Last updated on January 9, 2023
Azusa, Lost but Seeking | Illustration by Winona Nelson
Mono green control is an interesting archetype to build a deck around. Lots of the best control cards are in white or blue, with black also having control in the form of removal and discard. Green, on the other hand, isn’t as known for its control spells. But that doesn’t mean you can’t build a mono green control deck! You just need to get a little creative.
I chose to go with Azusa, Lost but Seeking as my commander for this deck because there are plenty of great things to do with its ability. The extra mana makes it easier for you to get a leg up on the competition, and you can take advantage of landfall abilities. There are also some fun interactions you can set up with certain cards that you can play repeatedly.
There are a few different methods when it comes to the control aspect of this deck, but none are very friendly. You have some artifact and enchantment removal, but lots of your control comes from stax cards like Torpor Orb. You also have some land destruction methods and some creative ways to make them more effective. Given the nature of this deck, it may be worth having a Rule 0 discussion before you try it out unless you know your playgroup is okay with stax.

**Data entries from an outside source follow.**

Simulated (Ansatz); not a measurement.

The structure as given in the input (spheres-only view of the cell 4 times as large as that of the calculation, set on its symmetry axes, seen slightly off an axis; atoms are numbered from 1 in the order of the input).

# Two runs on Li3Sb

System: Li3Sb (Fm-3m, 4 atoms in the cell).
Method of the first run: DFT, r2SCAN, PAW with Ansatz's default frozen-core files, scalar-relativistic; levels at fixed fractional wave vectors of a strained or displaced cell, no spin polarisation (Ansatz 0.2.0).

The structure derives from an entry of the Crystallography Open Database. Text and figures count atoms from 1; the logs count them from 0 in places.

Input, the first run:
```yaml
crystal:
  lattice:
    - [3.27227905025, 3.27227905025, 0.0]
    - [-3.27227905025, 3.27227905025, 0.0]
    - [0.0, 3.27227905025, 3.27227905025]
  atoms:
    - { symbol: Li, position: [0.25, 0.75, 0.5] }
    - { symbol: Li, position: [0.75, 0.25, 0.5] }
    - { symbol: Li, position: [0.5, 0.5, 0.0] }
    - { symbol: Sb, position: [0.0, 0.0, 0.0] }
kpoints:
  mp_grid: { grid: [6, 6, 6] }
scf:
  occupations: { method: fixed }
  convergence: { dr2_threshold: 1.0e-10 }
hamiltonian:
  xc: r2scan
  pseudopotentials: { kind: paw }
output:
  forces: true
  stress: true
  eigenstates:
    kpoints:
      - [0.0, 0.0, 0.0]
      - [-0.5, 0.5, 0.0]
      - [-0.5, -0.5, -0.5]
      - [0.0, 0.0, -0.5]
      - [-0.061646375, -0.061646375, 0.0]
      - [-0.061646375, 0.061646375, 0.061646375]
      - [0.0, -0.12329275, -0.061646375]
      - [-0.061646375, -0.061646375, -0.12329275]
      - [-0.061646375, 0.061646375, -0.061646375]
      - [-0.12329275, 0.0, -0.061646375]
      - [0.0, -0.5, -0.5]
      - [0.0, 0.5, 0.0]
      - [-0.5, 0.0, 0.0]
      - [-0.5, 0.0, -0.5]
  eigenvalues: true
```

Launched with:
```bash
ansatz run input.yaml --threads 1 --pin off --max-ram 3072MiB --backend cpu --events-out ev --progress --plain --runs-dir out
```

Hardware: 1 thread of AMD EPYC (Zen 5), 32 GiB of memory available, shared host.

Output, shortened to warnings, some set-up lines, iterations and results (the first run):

But that’s enough preamble, let’s get to the deck!
Tireless Tracker | Illustration by Eric Deschamps
Dryad of the Ilysian Grove
Emrakul, the Promised End
Kogla, the Titan Ape
Oracle of Mul Daya
Titania, Nature’s Force
Titania, Protector of Argoth
Vorinclex, Voice of Hunger
Arch of Orazca
Boseiju, Who Endures
Eye of Ugin
Field of the Dead
Maze of Ith
Mouth of Ronom
Sanctum of Ugin
Snow-Covered Forest x13
Temple of the False God
Tree of Tales
Yavimaya, Cradle of Growth
This deck has a couple of goals. Earlier in the game you should look to slow down your opponents and make sure that you’re staying ahead of them. You can do that with cards like Sphere of Resistance, which will be less effective against you because you can play more lands than your opponents. You also have more lands than you normally would in a deck ensuring that you get the most out of Azusa, Lost but Seeking and cards like Scapeshift.
Cards with landfall abilities like Scute Swarm and Horn of Greed are very strong in this deck. Ultimately you want to work your way up to casting Emrakul, the Promised End, which can have a big impact on the game.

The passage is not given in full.